Kilmarx said once the Trustees agreed it would be beneficial to admit women, much of the debate centered around how to increase the number of women on campus without decreasing the number of males.

The alumni worried that coeducation would lead to fewer men admitted.

David Weber '50 a former Trustee from 1971 to 1980 said, "alumni opinion provides a certain kind of resistance to dramatic change, but only to a very general level is that true."

Weber said the Trustees can also shape alumni opinion and the Board is not just restrained by it.

The board decided that ideally future classes would consist of the same number of men already on campus, 3,000, and coeducation would bring an additional 1,000 women.

"The board immediately recognized they were in a crunch," Kilmarx said. "The plan required several more dorms at huge expense or [the College would have] to reduce the number of men."

"The alumni said the latter would be totally unacceptable and be very divisive," he said. "For a while we thought we had an unsolvable dilemma."

Kilmarx said "almost overnight President Kemeny came forward with a solution. We had to get a quarter of those students off the campus all the time."

The D-Plan allowed the College to accept 33 percent more students without having to build more beds.

Mirroring the student body

As coeducation changed the face of the College's student body, the Trustees attempted to mirror this change.

"Here was a College with women as students and faculty and employees that needed to be represented on the board," Kilmarx said.

Kilmarx said the board discussed the importance of having a female member because the student body had significant female representation.

He said the board wanted to have an alumna serve but sufficient time had not passed for females to graduate from the College and gain the necessary experience in the professional world. The Board also discussed the possibility of having a female student serve as a Trustee, but that idea was not acceptable to many of the members. The Trustees were reluctant to wait until an alumna was eligible to serve on the Board. There was an immediate need for female representation so a solution was necessary.

A compromise was reached. Sally Freshette Maynard, a widow of a Dartmouth alumnus, was elected to the Board of Trustees in 1979.

"Although she was not a graduate of the College, she was part of the Dartmouth family," Kilmarx said.

"It was not until I left the board that the first female graduate of the College came on board," he said. "My successor on the board was the first alumna, Anne Fritz Hackett '76."

Currently there are two women on the Board of Trustees -- Susan Dentzer and Kate Stith-Cabranes.

Sex-blind admissions

The Trustees were still dealing with the ramifications of coeducation 10 years later when students again exerted their influence and demanded that the College begin sex-blind admissions.

Until 1980, the admissions process was conducted separately for men and women. No class was allowed to be more than 25 percent female.

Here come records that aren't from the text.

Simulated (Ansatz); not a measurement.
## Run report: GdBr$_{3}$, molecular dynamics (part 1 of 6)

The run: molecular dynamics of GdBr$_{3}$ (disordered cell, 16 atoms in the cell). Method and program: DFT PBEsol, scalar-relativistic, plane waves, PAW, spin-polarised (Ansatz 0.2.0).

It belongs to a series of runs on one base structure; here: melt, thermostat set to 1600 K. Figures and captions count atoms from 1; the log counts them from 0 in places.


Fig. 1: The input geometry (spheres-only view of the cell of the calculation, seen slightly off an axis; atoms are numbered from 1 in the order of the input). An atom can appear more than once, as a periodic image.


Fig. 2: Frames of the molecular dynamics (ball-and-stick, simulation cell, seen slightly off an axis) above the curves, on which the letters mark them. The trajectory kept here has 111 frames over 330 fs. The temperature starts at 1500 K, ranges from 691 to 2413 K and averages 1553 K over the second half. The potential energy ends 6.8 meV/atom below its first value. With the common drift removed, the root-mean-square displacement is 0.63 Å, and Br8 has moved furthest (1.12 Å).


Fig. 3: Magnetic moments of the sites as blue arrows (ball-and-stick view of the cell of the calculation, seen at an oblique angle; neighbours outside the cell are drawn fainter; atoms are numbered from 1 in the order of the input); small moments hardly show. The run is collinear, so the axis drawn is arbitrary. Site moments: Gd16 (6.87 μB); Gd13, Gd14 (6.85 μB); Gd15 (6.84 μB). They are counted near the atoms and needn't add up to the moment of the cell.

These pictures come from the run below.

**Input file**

The Trustee vote on sex-blind admissions occurred in 1980. Weber said the vote for sex-blind admissions differed from the original coeducation vote in that the Trustees had not agreed upon a way to address the admissions disparity prior to their meeting.

He said the debate over sex-blind admissions was heated. "The meeting was something of a shoot out," he said.

Unlike the 1971 vote, "there was not a consensual position going into the meeting among the Trustees," he said.

But Weber said Trustees acknowledged there was a disparity in the admissions process. Increasingly, academically stronger women were being rejected in favor of less qualified men in order to keep the stipulated gender ratio.

"The [admissions] decisions were illogical, being driven totally by gender and not in the best interests of the College," Weber said. "However, there was a lot of worry from the alumni about Dartmouth's ability to function competitively [athletically] in the Ivy League."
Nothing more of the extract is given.